Sometimes, financial institutions mistake their data warehouses for nothing more than massive data dumps. But in reality, a data warehouse should be your business powerhouse, not an operational data store.
The Gemineye Team Explains Why Data Warehouses are More than Data Dumps
Gemineye crew Brewster Knowlton, CEO and Maggie Chopp, Director of Business Development, discuss why true data warehouses are about much more than storage. A proper data warehouse should model, normalize, and unify data from multiple sources to create a single source of truth that provides the foundation for ALL decision-making and AI initiatives.
Key Takeaways in this Video Include:
- Data warehouses are about the quality of the data process, not just storage
- The true power of a data warehouse lies in its ability to model, clean, and define data consistently
- Organizations often mistake staging layers or data lakes for warehouses
- Effective data warehouses implement strict modeling, business logic, and normalization to enable scalable, insightful analysis
- The unsexy groundwork is the real differentiator in data maturity
Full Transcript
Alicia Disantis: Maggie, aren’t data warehouses just big data dumps?
Maggie Chopp: No, they’re not, but I can understand why some people might think that way.
I’m a data warehousing originally became a topic. People were treating it that way and just plopping everything in the spot and checking off the box and hoping that got them some level of result. We know now. It’s been a long time since those days.
Your data doesn’t do anything for you when it’s just sitting there. So, theoretically, yeah, you could have one of these at your organization. But if data warehousing is done well and right, it’s got a lot of things that are happening from the ingestion to the modeling, the centralizing, the logic, data cleaning, if you have it going on, out to the actual analysis.
So, no, a good data warehouse is actually producing an effect that the teams are then using to drive business outcomes.
So, no, they’re not just big data dumps, but we understand why. That’s a really common misconception.

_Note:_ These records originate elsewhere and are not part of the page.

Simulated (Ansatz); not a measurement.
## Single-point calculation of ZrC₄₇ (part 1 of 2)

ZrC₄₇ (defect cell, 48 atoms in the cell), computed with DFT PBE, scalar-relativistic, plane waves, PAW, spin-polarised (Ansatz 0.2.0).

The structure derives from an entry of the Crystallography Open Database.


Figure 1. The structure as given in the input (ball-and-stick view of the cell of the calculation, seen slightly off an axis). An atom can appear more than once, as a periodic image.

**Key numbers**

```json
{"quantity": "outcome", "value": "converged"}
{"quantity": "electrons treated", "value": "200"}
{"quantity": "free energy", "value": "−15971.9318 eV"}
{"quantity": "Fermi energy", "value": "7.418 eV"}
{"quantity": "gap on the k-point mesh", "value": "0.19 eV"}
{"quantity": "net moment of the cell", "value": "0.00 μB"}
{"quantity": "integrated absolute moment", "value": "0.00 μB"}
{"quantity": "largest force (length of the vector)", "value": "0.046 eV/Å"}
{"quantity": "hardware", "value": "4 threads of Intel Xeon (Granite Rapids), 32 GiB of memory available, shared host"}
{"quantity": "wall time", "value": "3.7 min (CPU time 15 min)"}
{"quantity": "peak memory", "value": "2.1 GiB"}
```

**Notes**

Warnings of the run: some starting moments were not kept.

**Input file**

Brewster Knowlton: The reality is, if you think your data warehouse is just a big data dump, congratulations. You don’t have a data warehouse. You have an operational data set like what you’ve just described. And a lot of cases is a staging layer or an ODS where you’re accumulating all this information. All of it is more or less raw, maybe with some minor date and D tagging and metadata, but it’s generally just a large swath of data.
When you get into the warehouse, that’s when you actually get into dimensionalization and modeling. I might have four different subject areas for different sources, excuse me, that have records about a member. Well, that needs to be in one spot so that I don’t have to go to four separate places to get my definition of a member. If I’ve done that, I’ve just created a fancy version of the isolated and disparate systems that I already have today.
So the data warehouse is where it comes up a lot more now in the context of AI is where that context, that awareness, that curation of not just data from a normalization perspective, but from an actual business definition standpoint has to be stored. Because if I have to go to seven different places and know all of these rules intuitively, there’s no scalability and there’s no leveraging the idea of what a data warehouse or lakehouse or whatever you want to call it, just this centralized, consolidated, mastered, normalize where definitions and logics are applied.
That has to be there. Everyone wants to talk about all the stuff that they want to do with AI. That’s like trying to design your bathroom in your kitchen before you figured out how big of a house you want to have. Do I need a foundation?
It’s like you can’t just go shopping for all the cool stuff until you’ve done the unsexy stuff, but that’s the important pieces that lay the groundwork, the foundation, literally and metaphorically for what you want to accomplish with AI in the future.
And of course, all of your natural other business focused data outcomes.
Maggie Chopp: And the last thing I to add, Alicia, because this is a really interesting question, is we talked to lots of credit unions that are going through a self-assessment process, and what we find is that they may say, hey, we have ten data sources in our data warehouse, but when you really look under the hood, they have two that are maybe, you know, being adjusted and modeled and used, and they have maybe eight other that are just being kind of dumped in.
So we really try to look beyond the surface level of is the data there, and present, to is the data being used, is kind of a different question.